BOLGATANGA (GHANA)
Ghana News Agency
August 29, 2021
The Women and Children’s Ministries of the Upper East Ghana Mission of the Seventh-Day Adventist (SDA) Church in Bolgatanga has called for the protection of women and children against all forms of abuse.
According to them, society was seemingly forgetting that abuses against children and women existed and noted that children who were the future leaders of Ghana, suffered various forms of abuses which affected their proper growth and development.
Members of the Ministries in the company of leadership of the Church held placards, sung and danced in procession on major streets within the Bolgatanga Township to draw the attention of the public to various abuses on women and children.

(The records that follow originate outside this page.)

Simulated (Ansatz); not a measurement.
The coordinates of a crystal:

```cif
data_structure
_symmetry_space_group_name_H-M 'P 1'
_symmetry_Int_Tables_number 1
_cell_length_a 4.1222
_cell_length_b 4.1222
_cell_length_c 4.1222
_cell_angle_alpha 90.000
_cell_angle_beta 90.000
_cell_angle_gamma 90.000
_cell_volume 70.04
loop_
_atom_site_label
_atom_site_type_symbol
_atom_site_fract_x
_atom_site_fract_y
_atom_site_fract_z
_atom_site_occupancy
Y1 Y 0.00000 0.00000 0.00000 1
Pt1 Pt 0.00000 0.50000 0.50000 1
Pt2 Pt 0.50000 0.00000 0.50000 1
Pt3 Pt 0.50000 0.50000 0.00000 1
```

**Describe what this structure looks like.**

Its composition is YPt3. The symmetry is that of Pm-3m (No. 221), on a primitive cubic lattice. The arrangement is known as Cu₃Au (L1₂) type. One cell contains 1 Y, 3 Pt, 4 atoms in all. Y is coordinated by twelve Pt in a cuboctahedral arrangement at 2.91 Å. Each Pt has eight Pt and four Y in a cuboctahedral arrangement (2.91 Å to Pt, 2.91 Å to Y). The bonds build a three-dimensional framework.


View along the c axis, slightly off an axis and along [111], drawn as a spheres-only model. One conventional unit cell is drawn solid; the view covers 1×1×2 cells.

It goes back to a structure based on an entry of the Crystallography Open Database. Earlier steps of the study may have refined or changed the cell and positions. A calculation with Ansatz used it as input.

Some of the placards had inscriptions such as “Report any form of abuse to the law enforcement agency,” “Implement laws and policies that promote gender equality,” “Verbal abuse can affect children psychologically,” “Kill violence before violence kills you,” among others.
Speaking to the Ghana News Agency (GNA) after the procession, Mrs Alice Mensah, the Director of the Upper East Ghana Mission, said the SDA Church as part of its activities for the year, reserved the day to raise awareness on abuses on women and children.
She said as women of the Church, they saw the need to remind members of the public and draw attention to the various forms of abuses against women and children in society.
“As women, we have to let the public know the various forms of abuses we and our children go through in the hands of some men in society. Abuses of all forms against women, children and even men are all over the place, and we have to remind people about such acts,” she said.
Mrs Mensah said it was critical as a country to protect the rights of women and children who were the most vulnerable in society, adding that prevention of all forms of abuse against children and women was a shared responsibility.
She said the focus was basically on women and children, “As for the men, most of them are able to prevent themselves from some of the abuses so we don’t really pay much attention to the men.”
Pastor Paul Atibilla, the Executive Secretary of the Upper East Ghana Mission of the SDA Church, said the women and children who participated in the procession, were from the Bolgatanga Central and the Berea branches of the Church, all within the Region.
He said children were gifts and blessings from God, and should be protected and supported to realise their potentials as the future leaders of Ghana.
Pastor Atibilla said young women who graduated from school, struggled to get jobs in most organisations, even though they had the required qualifications and bemoaned the attitudes of some officials who demanded sex from young female graduates before they offered them jobs.
He said God frowned on such acts, and called on persons with such ungodly behaviours to regard females seeking jobs as their sisters, and desist from abusing them sexually.